First, I hastily headed to the German deli vendor, where the lad and the lady behind the stall busily flipped sausages and topped buns with generous heaps of sauerkraut. The smell was amazing and for a little under four pounds I bought myself what could be the master of all New York City hot dogs, grilled to a crisp, resting on a bed of sauerkraut and soft bun and smothered in ketchup.
After gobbling that up, I headed to a vendor who was melting half-wheels of cheese vertically under an upside down flame. Systematically, at intervals, he would take one of the half-wheels and scrape off the bubbly, melted gooey top with his knife and slap it over a heap of hot mashed potatoes and pickles. As he did so, an audible gasp was heard from the excited crowd gathered round the stall. Then a lucky customer would buy the plate, scoop up the cheesy goodness, and the process would begin again. After gaping at the stall for quite a bit, I admit I was tempted, but decided to save my stomach space for more to come.

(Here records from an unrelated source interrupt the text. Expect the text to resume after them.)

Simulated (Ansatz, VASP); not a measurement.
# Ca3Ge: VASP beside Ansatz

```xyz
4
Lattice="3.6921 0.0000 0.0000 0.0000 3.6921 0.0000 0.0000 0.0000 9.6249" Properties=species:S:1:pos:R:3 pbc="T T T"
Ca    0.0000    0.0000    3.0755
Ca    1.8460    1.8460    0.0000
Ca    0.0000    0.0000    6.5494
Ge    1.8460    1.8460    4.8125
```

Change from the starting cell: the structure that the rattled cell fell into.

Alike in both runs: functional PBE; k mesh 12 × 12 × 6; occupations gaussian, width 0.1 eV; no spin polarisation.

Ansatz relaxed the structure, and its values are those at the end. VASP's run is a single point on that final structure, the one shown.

The next station was a curry station. Big, circular pots of curry bubbled in the open. There was chicken simmering in a red broth, potatoes and vegetables, and what looked most tempting to me: a green curry filled with seafood and chicken. I asked the vendor to give me a spoonful of the stuff over a pile of white jasmine rice. She artfully filled a plastic box with savory goodness and handed it to me. While I was eating, a family came up to me and asked where I had got the food, so I gave them some great, on-the-spot publicity.
After all that food one needs some refreshment, so I headed to a fresh juice stand offering rows and rows of rainbow colored juices and smoothies. The cranberry apple juice was two pounds but well worth it; sweet and tangy and tasting every bit like it was squeezed that morning.
And to round the day off, I had a freshly baked brownie off one of the baking vendors, because one always needs to end the meal with a brownie. Not as heavy as its American cousins, the English brownie is still chocolatey but flakier and not as overwhelming-- a sweet end to a great trip.